The world is going mobile and taking professionals with it. For a number of organizations, the outcome is better productivity and enhanced customer engagements. Still others encounter mismatched strategies and devices, creating a challenge in protecting the network and its users. When the latter is your reality, is mobility really worth the investment?
The question is likely asked in a number of board rooms throughout the country. It’s not an easy or inexpensive migration to adopt enterprise mobile solutions and making the business case to management is a challenge some aren’t willing to undertake. It’s possible that with the right features and internal controls, the company can see improvements to the bottom line as long as you know what to pick.
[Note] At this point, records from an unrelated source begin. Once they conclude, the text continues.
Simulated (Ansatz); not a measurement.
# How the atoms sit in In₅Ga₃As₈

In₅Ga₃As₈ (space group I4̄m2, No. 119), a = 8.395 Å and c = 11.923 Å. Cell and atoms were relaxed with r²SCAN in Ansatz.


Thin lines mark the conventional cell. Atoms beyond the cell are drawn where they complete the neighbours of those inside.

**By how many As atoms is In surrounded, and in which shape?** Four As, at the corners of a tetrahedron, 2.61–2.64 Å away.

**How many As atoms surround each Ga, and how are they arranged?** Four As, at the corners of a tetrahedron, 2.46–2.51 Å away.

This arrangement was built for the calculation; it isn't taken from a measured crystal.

In a Manage My IT article from last year, the author suggests there are essentially four mobile technology features that every business needs: performance, ease of use, reliability and security. Looking a little closer, performance should be a given. If the device can’t enhance the productivity of the user, there’s no value proposition for going mobile. Likewise, if it isn’t easy to use, the professional is likely to resist the opportunity.
Therein lies the argument in favor of a Bring Your Own Device (BYOD) strategy. Employees are likely to enjoy better performance and efficiency if they can choose their own device. Plus, if there’s only one device to keep track of for both personal and work activities, the employee is better engaged and able to improve performance.
Reliability and security need a bit more attention, not just from the user but also from corporate IT. As a general rule, if employees use an Android (News - Alert), iOS or Windows-based phone, seamless performance across applications and networks is assured. If a device is selected that can’t meet the performance expectations of the employee’s desktop, productivity will be lost. Likewise, if IT can’t access and monitor the device, security vulnerabilities are likely.
Fortunately, enterprise mobile solutions can include BYOD strategies and mobile device management solutions that allow IT direct insight into user habits and stop activities that can put the network and even the user at risk. Enforceable policies also help teach employees what type of behavior is acceptable and how best to manage data and applications on a personal device.
When the right strategy is in place and policies enforced, business stands to gain considerable value from mobile technology. The key is to identify how it fits a need for the enterprise and launch a strategy according to that need, measuring the benefits along the way. In doing so, the adoption of mobility and enterprise mobile solutions will certainly be worth the investment.